About LesterMartin

LesterMartin · ‎10-06-2016

The current exams and certifications, described at http://hortonworks.com/training/certification/, are still current. A decision has been made to postpone the launch of the updated certification program to a future date. As part of that eventual announcement, more time will be allowed for those currently preparing for the existing certification examinations to complete them. So... yes, you can continue to take the current exams. Good luck!

LesterMartin · ‎10-06-2016

RDD's saveAsTextFile does not give us the opportunity to do that (DataFrame's have "save modes" for things like append/overwrite/ignore). You'll have to control this prior before (maybe delete or rename existing data) or afterwards (write the RDD as a diff dir and then swap it out).

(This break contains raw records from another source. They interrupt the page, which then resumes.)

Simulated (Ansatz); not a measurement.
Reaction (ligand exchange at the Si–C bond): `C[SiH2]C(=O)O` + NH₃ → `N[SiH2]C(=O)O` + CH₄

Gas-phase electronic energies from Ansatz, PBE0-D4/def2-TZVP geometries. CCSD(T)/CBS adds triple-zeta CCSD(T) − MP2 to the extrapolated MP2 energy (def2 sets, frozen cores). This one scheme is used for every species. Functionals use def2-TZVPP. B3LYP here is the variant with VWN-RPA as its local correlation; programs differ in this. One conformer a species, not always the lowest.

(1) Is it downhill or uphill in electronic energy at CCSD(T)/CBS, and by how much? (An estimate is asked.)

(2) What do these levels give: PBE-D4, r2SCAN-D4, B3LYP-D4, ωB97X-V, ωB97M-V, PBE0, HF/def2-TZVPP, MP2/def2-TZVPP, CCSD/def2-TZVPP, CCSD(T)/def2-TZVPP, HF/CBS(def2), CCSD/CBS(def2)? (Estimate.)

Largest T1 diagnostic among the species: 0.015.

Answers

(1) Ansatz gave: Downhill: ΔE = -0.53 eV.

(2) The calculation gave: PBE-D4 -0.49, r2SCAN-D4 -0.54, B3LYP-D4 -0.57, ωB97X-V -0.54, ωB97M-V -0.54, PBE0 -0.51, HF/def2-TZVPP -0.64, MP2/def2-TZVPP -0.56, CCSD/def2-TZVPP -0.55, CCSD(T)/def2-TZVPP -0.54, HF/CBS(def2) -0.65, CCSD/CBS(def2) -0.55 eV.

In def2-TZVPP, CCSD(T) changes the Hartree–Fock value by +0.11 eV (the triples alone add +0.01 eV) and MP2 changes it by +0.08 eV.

LesterMartin · ‎10-06-2016

It is clear you've done some research already on YARN, so I'll try to respond briefly to each to see if my responses are what you are needing to proceed. 1. In general, the RM picks a worker node that can run the AM container, so yes, good to visualize it as a round-robin approach. 2. The RM has a subtask who is responsible to watch the AM's and if one of them dies can restart it's container on another node. The AM itself needs to be written in such a way that it is restartable, but generally speaking the ones we all use (MR, Tez, Spark, etc) are all restartable. That said, "the client" may, or may not, be affected, but the "job" itself can run to completion despite an AM failure. 3. This is up to the AM to request of the RM what container sizes it needs (and how many). So, yes, theoretically they could be of different sizes, but often will be the same size. Spark is a good example as we usually ask for N containers, but want them to all have the same # of cores and amount of memory. 4. I believe the RM is going to ensure all jars are shipped to the needed NodeManager (NM) instances on the worker nodes where your containers will be at. I also believe you have some options about pre-placing your jars on HDFS, but that's been a while since I toyed with than and it was with MapReduce. Hope this helps your understanding some. Good luck!

LesterMartin · ‎10-06-2016

Just get rid of "exec" as it thinks it is the script you are trying to run.

LesterMartin · ‎10-05-2016

I got a quick tutorial at https://martin.atlassian.net/wiki/x/C4BRAQ if it might help.

LesterMartin · ‎09-22-2016

Doh! @Sriharsha Chintalapani answer the questions in the comments section of another answer tells me "if you have parallelism lower than the topic partitions each executor of kafka spout will get multiple partitions to read from". Good stuff.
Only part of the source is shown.